35. We again fall back to the principle of law on burden of proof.  The Court cannot infer what is not tendered in evidence.  As a general rule, a Court of Law will not rely on conjecture or assumptions. Neither can it be left to the Court to speculate on what contribution the Plaintiff could have made.  Direct evidence must be tendered in support of such contribution.  It is the duty of a claimant to lay cogent evidence before Court.

36. Which leads me to a necessary finding.  The decision to prosecute this case through written submissions appears ultimately to have been ill considered and detrimental to the Plaintiff.  It denied her the chance to fully ventilate the case. The veracity of the evidence on both sides remained untested.  We have averments on oath which are denied by averments on oath.  It is the word of the Plaintiff as against the word of the defendant, a situation that reminds me of Section 3(4) of the Evidence Act which provides;

“Section 3(4). A fact is not proved when it is neither proved or disproved”

37. Finally, I must acknowledge that Article 45(3) of the Constitution does recognise that parties to a marriage are entitled to equal rights at the time of the marriage, during the marriage and at dissolution of the marriage.  That, however, in my understanding, does not mean that the mere fact of being married entitles a spouse to a share of property acquired solely by the other spouse.

38. I am guided in this holding by the dictum of Kiage JA in PNN Vs. ZWN [2017] eKLR where he stated;

“First, while I take cognizance of the marital equality ethos captured in Article 45(3) of the Constitution, I am un persuaded that the provision commands a 50:50 partitioning of matrimonial property upon the dissolution of a marriage.  The text is plain enough;

“45(3) Parties to a marriage are entitled to equal rights at the time of marriage, during marriage and at the dissolution of the marriage.”

To my mind, all that the Constitution declares is that marriage is a partnership of equals.  No spouse is superior to the other.  In those few words all forms of gender superiority – whether taking the form of open or subtle chauvinism, misogyny, violence, exploitation or the like have no place.  They restate essentially the equal dignity and right of men and women within the marriage compact.  It is not a case of master and servant.  One is not to ride rough shod over the rights of the other.  One is not to be a mere appendage cowered into silence by the sheer might of the other flowing only from that other's gender.  The provision gives equal voice and is meant to actualize the voluntariness of marriage and to hold inviolate the liberty of the marital space.  So in decision making; from what shall be had for dinner to how many children (if any) shall be borne, to where the family shall reside or invest all the way to who shall have custody of children and who shall keep what in the unfortunate event of marital breakdown, the parties are equal in the eyes of the law.
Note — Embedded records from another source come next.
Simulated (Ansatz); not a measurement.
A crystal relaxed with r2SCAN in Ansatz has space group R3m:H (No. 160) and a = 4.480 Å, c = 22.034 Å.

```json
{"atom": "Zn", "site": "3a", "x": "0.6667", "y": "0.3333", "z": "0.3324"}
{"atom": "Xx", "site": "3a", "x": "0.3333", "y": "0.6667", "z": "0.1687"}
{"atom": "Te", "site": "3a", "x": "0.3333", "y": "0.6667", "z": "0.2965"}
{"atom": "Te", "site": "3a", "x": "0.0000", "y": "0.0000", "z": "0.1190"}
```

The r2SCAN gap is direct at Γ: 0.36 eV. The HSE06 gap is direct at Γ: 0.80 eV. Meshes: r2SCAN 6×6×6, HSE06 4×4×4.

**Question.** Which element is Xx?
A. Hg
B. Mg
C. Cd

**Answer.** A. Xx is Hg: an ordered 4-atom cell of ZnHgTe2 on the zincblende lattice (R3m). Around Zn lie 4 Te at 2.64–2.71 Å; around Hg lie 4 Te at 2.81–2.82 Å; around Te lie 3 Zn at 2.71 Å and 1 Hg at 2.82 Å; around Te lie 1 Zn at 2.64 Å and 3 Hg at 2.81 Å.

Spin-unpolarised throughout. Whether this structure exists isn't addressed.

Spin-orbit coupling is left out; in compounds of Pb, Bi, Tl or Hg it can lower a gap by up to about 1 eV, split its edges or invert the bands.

Doe this marital equality recognized in the Constitution mean that matrimonial property should be divided equally.  I do not think so.  I take this view while beginning from the premise that all things being equal, and both parties having made equal effort towards the acquisition, preservation or improvement of family property, the process of determining entitlement may lead to a distribution of 50:50 or thereabouts.  That is not to say, however, that as a matter of doctrine or principle, equality of parties translates to equal proprietary entitlement.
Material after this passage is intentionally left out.